Re: [PATCH v4] erofs: replace erofs_unzipd workqueue with per-cpu threads

From: Gao Xiang
Date: Wed Feb 08 2023 - 03:13:06 EST




On 2023/2/8 14:58, Sandeep Dhavale wrote:
On Mon, Feb 6, 2023 at 6:55 PM Gao Xiang <hsiangkao@xxxxxxxxxxxxxxxxx> wrote:



On 2023/2/7 03:41, Sandeep Dhavale wrote:
On Mon, Feb 6, 2023 at 2:01 AM Gao Xiang <xiang@xxxxxxxxxx> wrote:

Hi Sandeep,

On Fri, Jan 06, 2023 at 07:35:01AM +0000, Sandeep Dhavale wrote:
Using per-cpu thread pool we can reduce the scheduling latency compared
to workqueue implementation. With this patch scheduling latency and
variation is reduced as per-cpu threads are high priority kthread_workers.

The results were evaluated on arm64 Android devices running 5.10 kernel.

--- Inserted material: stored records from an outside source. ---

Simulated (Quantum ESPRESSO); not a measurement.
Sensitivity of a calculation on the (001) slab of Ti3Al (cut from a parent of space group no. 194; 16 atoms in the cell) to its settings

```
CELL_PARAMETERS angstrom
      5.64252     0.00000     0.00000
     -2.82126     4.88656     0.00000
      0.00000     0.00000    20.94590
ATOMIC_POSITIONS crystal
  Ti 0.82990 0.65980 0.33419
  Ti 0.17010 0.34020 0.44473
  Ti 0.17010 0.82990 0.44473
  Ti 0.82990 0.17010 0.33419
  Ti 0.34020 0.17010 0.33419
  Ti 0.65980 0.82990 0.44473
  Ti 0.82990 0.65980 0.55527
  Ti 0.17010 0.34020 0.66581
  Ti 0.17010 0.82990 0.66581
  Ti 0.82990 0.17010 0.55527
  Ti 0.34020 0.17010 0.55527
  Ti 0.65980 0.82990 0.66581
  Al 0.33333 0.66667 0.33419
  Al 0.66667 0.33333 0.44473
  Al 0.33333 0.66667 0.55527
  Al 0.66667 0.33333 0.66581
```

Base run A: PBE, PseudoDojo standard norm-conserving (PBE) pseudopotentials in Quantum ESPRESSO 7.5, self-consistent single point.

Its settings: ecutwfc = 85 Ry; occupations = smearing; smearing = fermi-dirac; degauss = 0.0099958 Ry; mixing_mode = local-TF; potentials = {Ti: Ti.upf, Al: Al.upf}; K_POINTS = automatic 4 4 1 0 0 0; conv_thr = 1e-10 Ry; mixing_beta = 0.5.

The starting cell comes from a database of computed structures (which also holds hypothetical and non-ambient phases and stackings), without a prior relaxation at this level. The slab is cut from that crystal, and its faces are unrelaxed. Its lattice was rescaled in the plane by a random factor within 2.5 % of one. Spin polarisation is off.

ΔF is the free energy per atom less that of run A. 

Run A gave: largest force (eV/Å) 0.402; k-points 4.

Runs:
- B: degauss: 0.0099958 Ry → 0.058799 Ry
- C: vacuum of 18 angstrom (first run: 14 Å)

The table below shows resulting improvements of total scheduling latency
for the same app launch benchmark runs with 50 iterations. Scheduling
latency is the latency between when the task (workqueue kworker vs
kthread_worker) became eligible to run to when it actually started
running.
+-------------------------+-----------+----------------+---------+
| | workqueue | kthread_worker | diff |
+-------------------------+-----------+----------------+---------+
| Average (us) | 15253 | 2914 | -80.89% |
| Median (us) | 14001 | 2912 | -79.20% |
| Minimum (us) | 3117 | 1027 | -67.05% |
| Maximum (us) | 30170 | 3805 | -87.39% |
| Standard deviation (us) | 7166 | 359 | |
+-------------------------+-----------+----------------+---------+

Background: Boot times and cold app launch benchmarks are very
important to the android ecosystem as they directly translate to
responsiveness from user point of view. While erofs provides
a lot of important features like space savings, we saw some
performance penalty in cold app launch benchmarks in few scenarios.
Analysis showed that the significant variance was coming from the
scheduling cost while decompression cost was more or less the same.

Having per-cpu thread pool we can see from the above table that this
variation is reduced by ~80% on average. This problem was discussed
at LPC 2022. Link to LPC 2022 slides and
talk at [1]

[1] https://lpc.events/event/16/contributions/1338/

Signed-off-by: Sandeep Dhavale <dhavale@xxxxxxxxxx>
---
V3 -> V4
* Updated commit message with background information
V2 -> V3
* Fix a warning Reported-by: kernel test robot <lkp@xxxxxxxxx>
V1 -> V2
* Changed name of kthread_workers from z_erofs to erofs_worker
* Added kernel configuration to run kthread_workers at normal or
high priority
* Added cpu hotplug support
* Added wrapped kthread_workers under worker_pool
* Added one unbound thread in a pool to handle a context where
we already stopped per-cpu kthread worker
* Updated commit message

I've just modified your v4 patch based on erofs -dev branch with
my previous suggestion [1], but I haven't tested it.

Could you help check if the updated patch looks good to you and
test it on your side? If there are unexpected behaviors, please
help update as well, thanks!
Thanks Xiang, I was working on the same. I see that you have cleaned it up.
I will test it and report/fix any problems.

Thanks,
Sandeep.

Thanks! Look forward to your test. BTW, we have < 2 weeks for 6.3, so I'd
like to fix it this week so that we could catch 6.3 merge window.


I've fixed some cpu hotplug errors as below and added to a branch for 0day CI
testing.

Hi Xiang,
With this version of the patch I have tested
- Multiple device reboot test
- Cold App launch tests
- Cold App launch tests with cpu offline/online

All tests ran successfully and no issue was observed.

Okay, thanks! I will resend & submit this version for -next now
and test on my side if no other concerns.

Thanks,
Gao XIang